I want to cloak, but not from spiders
| 1:25 am on Mar 30, 2002 (gmt 0)|
I have never used a cloaking script, but I know how they work.
I want to serve custom pages only to a few specific referring domains. BUT I DONT WANT TO WORRY ABOUT SE SPIDERS THINKING I AM TRYING TO FOOL THEM... I AM NOT.
I have used the .htaccess file to specify the default page for my domain to be my CGI script. The script checks the HTTP_REFERER and serves the custom page if appropriate. Otherwise it serves the normal defaul page for the domain: the one that the SE's have in their index.
Type my domain name in your browser and you get the normal default page. Click on a link to my domain name and you get the default page... unless the link you click is on one of a small (less than 100) number of specific sites.
This all works fine, but I am worried if there is a way for a spider to detect that my default page is a script and not a static page. The spiders' normal tricks would not trip an alarm... they can try coming at me from any IP address they want and they will still get the normal default page, as will anyone else except if from the few specified domains.
Any help will certainly be appreciated!
| 1:54 am on Mar 30, 2002 (gmt 0)|
Since most spiders don't show up with referral info, you shouldn't have any problem. However, there are some link indexing spam programs that will pass the referral from the page they were previously on.
If one of those programs were to visit one of the pages on your referral list and then visit your site, you would end up giving them the customized page. Many of those programs are used to generate link lists which end up getting published somewhere.
Does your script serve the two different versions as the same file name or does it deliver two different file names?

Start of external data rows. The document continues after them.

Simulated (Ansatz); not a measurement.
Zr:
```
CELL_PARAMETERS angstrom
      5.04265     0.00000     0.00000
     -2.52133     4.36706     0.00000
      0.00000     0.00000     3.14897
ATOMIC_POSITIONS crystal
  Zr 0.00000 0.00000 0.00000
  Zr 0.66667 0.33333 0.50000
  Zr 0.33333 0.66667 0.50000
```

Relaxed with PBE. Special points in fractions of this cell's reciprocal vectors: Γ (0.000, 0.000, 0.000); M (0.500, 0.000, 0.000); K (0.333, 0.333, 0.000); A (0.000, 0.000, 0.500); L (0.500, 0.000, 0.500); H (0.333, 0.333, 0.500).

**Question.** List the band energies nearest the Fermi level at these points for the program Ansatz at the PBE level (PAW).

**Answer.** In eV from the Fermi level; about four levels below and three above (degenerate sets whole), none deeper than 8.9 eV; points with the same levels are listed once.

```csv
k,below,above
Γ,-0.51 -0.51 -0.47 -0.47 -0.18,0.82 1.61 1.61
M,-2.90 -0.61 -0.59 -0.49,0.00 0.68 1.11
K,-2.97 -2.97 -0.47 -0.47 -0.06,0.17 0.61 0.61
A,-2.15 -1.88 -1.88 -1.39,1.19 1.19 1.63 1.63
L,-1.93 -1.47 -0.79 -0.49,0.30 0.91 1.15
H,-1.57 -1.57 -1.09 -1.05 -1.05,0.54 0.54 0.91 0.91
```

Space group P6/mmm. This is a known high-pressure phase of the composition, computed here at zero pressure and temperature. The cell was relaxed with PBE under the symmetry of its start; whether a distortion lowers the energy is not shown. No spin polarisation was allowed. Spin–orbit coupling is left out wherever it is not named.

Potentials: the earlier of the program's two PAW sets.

| 9:06 pm on Mar 30, 2002 (gmt 0)|
WebGuerrilla - Thanks for your comments. The script only runs when the browser/spider requests the top level domain name. So the "name" of the file is just the domain name.
Any additional thoughts?
| 9:27 pm on Mar 30, 2002 (gmt 0)|
The only SE bot that may foul you up is AskJeeves -- sometimes they crawl with a referrer back to them.
| 11:03 pm on Mar 30, 2002 (gmt 0)|
As long as the script isn't serving up two different file names, I don't think you will have a problem. As little mentioned, AJ does like to show up with a referring url.
If AJ were to crawl a site on your list, and then show up at your site with the previous sites referral info, it would only cause a problem if your script ended up sending them to domain.com/index2.html. That would get indexed, and then potentially show up in search results, therby allowing people other than your intended audience to see it. But if the script just serves up domain.com, then anyone clicking on a SERP link would get picked up by the script, so they would end up where you want them to be. (but AJ would get a different page than most humans)
One idea that might make it a little more full proof would be to check both the referral, and the UA. That way a matching referral with a search engine UA wouldn't cause a customized page to be served.
One idea to make it a little
| 12:10 am on Mar 31, 2002 (gmt 0)|
Excellent input everyone!
I am going to add WebGuerrilla's enhancement as well, just to keep it nice and tidy.